What I Liked about Edmonton - My First Experience

Not many people know that I actually wanted to settle in Alberta upon my immigration to Canada. This province has long attracted me for its...

Not many people know that I actually wanted to settle in Alberta upon my immigration to Canada. This province has long attracted me for its beautiful nature, especially the Canadian Rockies. However, my preference was always Calgary, and never Edmonton. Ironically, I still have not made it to Calgary, even though I've lived in Canada for almost six years.
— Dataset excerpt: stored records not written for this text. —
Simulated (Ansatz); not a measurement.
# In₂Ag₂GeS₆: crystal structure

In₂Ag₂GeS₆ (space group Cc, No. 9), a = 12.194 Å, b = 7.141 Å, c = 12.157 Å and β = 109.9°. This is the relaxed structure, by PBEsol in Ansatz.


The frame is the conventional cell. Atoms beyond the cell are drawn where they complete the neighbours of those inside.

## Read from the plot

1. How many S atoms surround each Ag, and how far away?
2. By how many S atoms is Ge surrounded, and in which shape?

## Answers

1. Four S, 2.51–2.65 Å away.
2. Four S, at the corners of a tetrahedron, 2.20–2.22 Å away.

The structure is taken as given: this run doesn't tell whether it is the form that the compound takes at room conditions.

I'm a strong believer that you should visit any city only if the weather is right for that. What I mean by that is that a "bad" weather (rainy, windy, too cold or too hot, etc.) can bias your opinion and make you have a bad impression.
The weather in Edmonton was perfect with fall colours in its prime, so no wonder I liked Edmonton. 
While it was still summer hot in Toronto in late September with daytime temperatures reaching 30 C / 86 F , Edmonton was already in a deep autumn. The leaves had already turned yellow and were about to fall off the trees.
High level bridge connects Central and University neighbourhoods across the North Saskatchewan River.
Edmonton's Grouse Grind.
The busiest Pokemon Go's stop in Edmonton.
Edmonton's sign is encouraging to smile.
Being the capital of Alberta, Edmonton hosts the beautiful Alberta Legislature Building. Edmontonians call it "The Ledge". 
It's over a century old and built in the Beaux Arts style.
Alberta Legislature Building sits on the hill overlooking the North Saskatchewan River which was the location of Fort Edmonton, the first permanent fur trading post settled by Europeans in the area.
The flag still shows what country this fort once belonged.
The park around Alberta Legislature Building looked very secluded in the fall, but I'm sure it's very busy in the summer.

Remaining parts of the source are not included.